The charity Women's Aid has also expressed concern this year that accusations of parental alienation may lead to a history of an abusive relationship not being given enough weight.
While some campaigners have tried to press for its recognition as a syndrome the charity warned the development of the theory in the US has been highly disputed.
All of this is very challenging for the family courts to manage.
In one case in 2010 which provoked debate a family court ordered a 12-year-old boy should be transferred from living with his mum, to his dad.
Contact with his father had broken down four years previously, but the court battles had lasted most of his life.
An appeal by his mother was turned down.
Then an appeal on behalf of the boy led to him being put into foster care with the aim of building contact with his father before a move.

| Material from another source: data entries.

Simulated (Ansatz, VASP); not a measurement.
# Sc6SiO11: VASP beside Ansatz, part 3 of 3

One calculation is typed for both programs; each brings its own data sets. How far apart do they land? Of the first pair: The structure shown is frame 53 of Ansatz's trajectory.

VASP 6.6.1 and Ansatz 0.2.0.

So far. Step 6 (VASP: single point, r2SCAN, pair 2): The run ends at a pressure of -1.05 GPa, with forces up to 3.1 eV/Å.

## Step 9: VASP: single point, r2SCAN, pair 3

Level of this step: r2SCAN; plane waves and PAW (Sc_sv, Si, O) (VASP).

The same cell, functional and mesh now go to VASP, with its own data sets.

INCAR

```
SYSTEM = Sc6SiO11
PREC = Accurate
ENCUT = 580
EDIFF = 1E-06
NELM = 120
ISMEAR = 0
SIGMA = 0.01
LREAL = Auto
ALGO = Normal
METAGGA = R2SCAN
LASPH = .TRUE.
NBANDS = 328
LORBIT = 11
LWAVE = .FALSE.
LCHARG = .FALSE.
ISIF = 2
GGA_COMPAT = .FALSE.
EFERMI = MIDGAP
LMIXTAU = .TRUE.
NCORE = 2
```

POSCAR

In contact sessions with his father, the boy was described as sitting with his head in his lap, hands over his ears.
The court eventually accepted the order could not be enforced.
The judge was told the father, described as "wholly deserving", was heard sobbing as he left the final contact meeting.
CAFCASS said it hopes its guidelines will help form a basis for social workers to explore what is happening with both parents, rather than attributing blame.
But Sarah Parsons also said it is important not to overlook the lifelong impact where a child is alienated.
"It can be devastating, an adult can look back on childhood and feel misled by trusted parents, adults can have mental health issues, just like any other abuse would result in."